Lt. Cmdr. Chris Mills gets a hug from his wife, Paige, and 14-year-old son, Dillon, after stepping out of his helicopter Friday night at Naval Air Facility Atsugi. Mills, a pilot, was among 45 crew members from HSL-51 who departed for the Gulf region in late January; they're the last sailors from Atsugi to return home from the war. (Jennifer H. Svan / S&S)
ATSUGI NAVAL AIR FACILITY, Japan — After 177 days at sea and six months away from family and friends, 20 Helicopter Anti-Submarine Squadron Light 51 air-crew members returned home from the Persian Gulf on Friday night.
Four helicopters appeared in Atsugi’s overcast skies about 5:30 p.m. They touched down on the flight line one at a time. Seconds later, when the engines quit, spouses toting kids and balloons ran out to embrace the weary warriors.
“It’s good to be home,” said Lt. Cmdr. Chris Mills, a pilot and officer-in-charge of HSL-51’s Detachment 5.
In all, HSL-51 gets back 45 of its members: the maintainers were due to arrive at Atsugi on Saturday after the USS Gary and USS Vandegrift pulled into Yokosuka Naval Base following a six-month deployment.
The maintainers are the last sailors from Atsugi to return to Japan from Operation Iraqi Freedom, officials said.
All the aircraft are “coming back dry and everyone’s coming back alive, and that’s a successful deployment,” said Navy Cmdr. D.H. Fillion, HSL-51 commanding officer.

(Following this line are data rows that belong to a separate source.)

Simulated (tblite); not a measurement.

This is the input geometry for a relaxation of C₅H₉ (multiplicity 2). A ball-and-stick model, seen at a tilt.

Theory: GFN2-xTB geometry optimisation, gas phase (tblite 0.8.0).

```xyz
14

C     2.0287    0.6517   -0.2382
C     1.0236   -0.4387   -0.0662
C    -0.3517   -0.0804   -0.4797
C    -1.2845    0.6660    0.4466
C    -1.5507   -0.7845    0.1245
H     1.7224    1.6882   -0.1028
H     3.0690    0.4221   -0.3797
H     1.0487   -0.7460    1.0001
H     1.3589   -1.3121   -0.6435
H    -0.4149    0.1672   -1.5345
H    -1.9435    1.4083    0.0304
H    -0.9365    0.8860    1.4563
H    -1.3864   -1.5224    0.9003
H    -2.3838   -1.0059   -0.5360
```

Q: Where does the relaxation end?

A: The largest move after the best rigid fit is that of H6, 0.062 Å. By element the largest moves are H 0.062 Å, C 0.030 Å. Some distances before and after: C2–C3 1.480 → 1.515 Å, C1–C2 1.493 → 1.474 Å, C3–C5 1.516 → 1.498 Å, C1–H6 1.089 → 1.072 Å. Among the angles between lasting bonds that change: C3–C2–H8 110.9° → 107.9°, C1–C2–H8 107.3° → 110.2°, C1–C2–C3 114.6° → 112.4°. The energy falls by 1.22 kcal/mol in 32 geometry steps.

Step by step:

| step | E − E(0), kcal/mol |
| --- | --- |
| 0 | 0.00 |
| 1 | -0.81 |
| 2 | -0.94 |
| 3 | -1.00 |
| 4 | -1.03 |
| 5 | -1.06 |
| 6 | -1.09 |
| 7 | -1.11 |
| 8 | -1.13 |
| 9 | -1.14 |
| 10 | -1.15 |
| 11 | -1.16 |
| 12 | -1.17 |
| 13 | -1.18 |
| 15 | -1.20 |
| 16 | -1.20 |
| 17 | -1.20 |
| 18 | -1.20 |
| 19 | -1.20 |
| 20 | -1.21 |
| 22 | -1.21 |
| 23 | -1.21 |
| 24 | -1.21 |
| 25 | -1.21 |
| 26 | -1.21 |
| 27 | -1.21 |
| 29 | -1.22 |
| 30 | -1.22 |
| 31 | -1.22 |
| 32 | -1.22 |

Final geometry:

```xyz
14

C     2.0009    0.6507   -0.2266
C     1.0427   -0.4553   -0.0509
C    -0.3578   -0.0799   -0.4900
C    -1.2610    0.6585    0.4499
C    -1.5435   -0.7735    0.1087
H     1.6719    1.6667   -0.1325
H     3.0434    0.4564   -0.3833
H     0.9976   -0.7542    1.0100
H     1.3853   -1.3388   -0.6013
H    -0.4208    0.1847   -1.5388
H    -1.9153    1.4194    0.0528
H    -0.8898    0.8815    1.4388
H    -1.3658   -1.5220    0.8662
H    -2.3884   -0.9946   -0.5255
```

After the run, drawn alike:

The sailors left in January expecting a four-month deployment, said Petty Officer 2nd Class William Smouse.
But after combat operations in Iraq officially ended in May, the SH-60B Seahawk helicopters were called on to escort allied prepositional ships and supply vessels in the Red Sea and Straits of Hormus — the entrance to the Arabian Gulf — among other missions, Mills said.
Their task: to protect ships from small-boat suicide attacks.
The sailors flew in the Navy’s most advanced SH-60B birds, which were equipped with infrared sensors, torpedoes and machine guns, said Lt. Cmdr. Neil Lipscomb.
Mills called the missions, flown mostly at night, challenging. Crews had to fly low over the water, wearing night-vision goggles and employing “forward-looking” infrared to spot small, unlit vessels with no radar, he said.
Smouse said sailors from the two detachments also engaged in “pirate hunting” off the coast of Africa and in the Red Sea, Indian Ocean and Arabian Gulf after the war.
Petty Officer 2nd Class Jonathan Dobbins said the helos and their crews played an important role during the war: “We escorted a Marine Battle Group in. They were the ones that went into Iraq and did their stuff,” he said.
One detachment from HSL-51 was assigned to the USS Gary during the deployment, while the other was with the USS Vandegrift — the last Yokosuka ships to return from Operation Iraqi Freedom. HSL-51 provides combat-ready helicopter detachments aboard ships from Yokosuka, providing the first line of defense when the vessels are out to sea.
While waiting for the helicopters to land, spouses tried to contain a mix of excitement and nerves. The almost daily bad news from Iraq of more soldiers dying in sporadic attacks didn’t faze them, some said.
“I think if you got up every single day and thought, ‘Oh my God,’ you wouldn’t survive the six months by yourself,” said Laurie Drenning, 29.